At 25 °C the solid wood samples had the highest mean strength, but were not significantly different from the EPIs, PRF, MF, and PUR-1. No significant differences were found between all of the adhesively bonded samples, with the exception of PUR-3, which had the lowest mean strength of 4 MPa. PUR-3 could be statistically separated from the solid wood and both EPI formulations, but was not significantly different from the PRF, MF, and the other PUR adhesives.
Typically, wood adhesive joints are designed to be stronger than solid wood at room temperature [
22]. However, we found that the samples with adhesive bonds were not as strong as the solid wood controls. One possible cause for the observed behavior is that the samples were vacuum dried before testing. It is known that dry wood has a higher strength than wood at the typical test conditions of 12% wood moisture content; however, this strengthening may not happen over the adhesive bonds. Since the goal of these tests were to compare the strength loss due to heat alone (and avoid moisture effects) all tests were conducted under dry conditions.
At 260 °C, a much wider range of adhesive performance could be observed. Again, the solid wood had the highest mean strength. All adhesives, except for the PURs, were not statistically different from solid wood at 260 °C. EPI-1 had a mean strength of 1.2 MPa at 260 °C, and its performance was significantly better than the PUR formulations but below that of all other adhesives. Finally, no significant differences could be observed among the PUR formulations, although PUR-1 had the highest mean failure stress of 0.3 MPa.
3.2. Creep Tests
The results of the creep tests with an applied bondline stress of 6.8 MPa are represented with the average curve of the five replicates in
Figure 5. On the
Y-axis is the deformation normalized to the initial deformation this normalization helps to account for variation in stiffness between samples, so that the creep behavior can be compared against samples [
23]. In these tests the internal temperature of the wood was raised at 4 °C per minute until 260 °C (approximately 60 min into the test). Once the samples reached 260 °C they were held at temperature for an additional 60 min, or until failure. As can be seen, the normalized deformation increased in an approximately linearly fashion until the maximum temperature was reached. For the adhesives that passed the test, the deformation was relatively constant after the maximum temperature was reached.
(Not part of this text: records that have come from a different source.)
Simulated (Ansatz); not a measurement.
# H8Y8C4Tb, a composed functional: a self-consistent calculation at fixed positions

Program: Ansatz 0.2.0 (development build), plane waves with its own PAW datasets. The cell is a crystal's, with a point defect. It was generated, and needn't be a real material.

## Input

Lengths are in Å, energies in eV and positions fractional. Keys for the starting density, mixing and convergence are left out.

All adhesive chemical formulations, except the polyurethanes, passed the creep test and exhibited no failures either during the temperature ramp, or during the remaining hold time at elevated temperature. The polyurethane adhesives began to fail after the 60-min mark, with failure times ranging from 58 to 72 min of heating. Of the polyurethane chemistries, PUR-2 and PUR-3 failed in all five replicates. Of the two adhesives, PUR-3 lasted longer during the creep test, with an average time of 61 min and 24 s, compared to 58 min and 7 s for PUR-2. PUR-1 passed the test two times and failed three of the five replicates, with an average failure time of 66 min and 39 s for the three replicates that failed. All three polyurethane adhesives showed that there were no significant differences between the failure times in the cases that failed (ANOVA, p-value = 0.58).
4. Discussion
The purpose of this work was to better understand how the risk of heat delamination in CLT depends upon the adhesive. It builds upon the previous work of Zelinka, et al. [
13], who used quasi-static tests to explore how adhesive strength depended on temperature. There are two different ways to examine the reduction in strength with temperature; the results at high temperature for a given type of adhesive can be either normalized to the same adhesive’s strength at room temperature, or it can be compared against the strength of solid wood at any temperature. The first analysis is useful for comparing how different adhesives lose strength as the temperature is increased, while the second method is useful for examining which adhesives are the strongest at high temperatures. Both analyses are shown in
Figure 6.
The strength of the adhesives relative to solid wood shown in
Figure 6 can be used to better understand the risk of delamination during a fire event for CLT compartments. At present, three different adhesive formulations have passed the full-scale fire test as presented in PRG-320 for non-heat delaminating adhesives. Of the three qualifying adhesives, two were MF formulations and one was a PUR formulation [
12,
24]. The quasi-static test data shown in
Figure 6 shows that PUR adhesives have very little strength at 260 °C. Therefore, the fact that a PUR adhesive passed the full-scale test without delamination leading to fire regrowth suggests that very little strength at elevated temperature is needed to prevent delamination. This should not be surprising as it can be shown that shear forces acting along the fire-exposed adhesive bondline were minimal within CLT floor systems [
14]. The implications of these findings suggests that it should be relatively easy for non-PUR systems to pass the PRG-320 test, and that even the PUR systems do not need to have excessive strength at 260 °C to pass the test.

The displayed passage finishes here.